Kahlil Almustafa remembers his mother in an interview with his friend Kamilah Duggins.
Transcript
KA: My mom, she made us feel like we were royalty of some sort. We were very important. So for example, I take her making cream of tuna. Now cream of tuna is the most cheapest meal ever. And I know there is some milk product and tuna fish and it was hot and it would be on toast. And we would cut it up with a knife and fork and eat it in like little squares but it was so fancy for us. I can remember we used to pick cans, we would go to a vacant lot and the way that my mom was there was no shame in that, that was an adventure, and that was fun.

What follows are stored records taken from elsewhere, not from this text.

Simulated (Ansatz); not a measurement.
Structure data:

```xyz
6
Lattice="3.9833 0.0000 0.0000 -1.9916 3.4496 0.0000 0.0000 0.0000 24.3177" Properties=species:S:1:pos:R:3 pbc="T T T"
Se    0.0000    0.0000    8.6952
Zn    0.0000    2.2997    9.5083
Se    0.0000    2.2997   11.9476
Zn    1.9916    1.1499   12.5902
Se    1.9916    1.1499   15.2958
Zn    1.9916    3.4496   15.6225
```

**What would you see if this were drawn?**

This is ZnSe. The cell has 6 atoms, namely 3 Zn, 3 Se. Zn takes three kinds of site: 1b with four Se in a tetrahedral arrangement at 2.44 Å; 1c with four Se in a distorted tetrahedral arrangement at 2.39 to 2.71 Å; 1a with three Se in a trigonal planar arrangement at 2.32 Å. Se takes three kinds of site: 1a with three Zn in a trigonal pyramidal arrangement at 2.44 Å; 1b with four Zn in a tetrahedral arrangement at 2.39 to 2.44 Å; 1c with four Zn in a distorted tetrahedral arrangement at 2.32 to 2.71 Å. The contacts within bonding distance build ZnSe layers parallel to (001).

I remember I would pray a lot when she was sick and when my mom died I gave up on religion. My mom, she was cremated and she was put in an urn. And my grandmother comes from another generation did not understand cremation or my mothers ashes being in the house. And my grandmother wrapped it up in a box and wrapped it up in a plastic bag and gave it to me and said ’Bury this in the backyard.’
I got the shovel out of the garage and I dug a hole; and I put my mom in the ground; and I covered her up. So when things would go wrong in my life or I would be a confused or questioning thing. I would go in the backyard and just sit and talk to her. And the relationship with my mom was different than the relationship with this god in the sky. I knew exactly where she was. I put here there.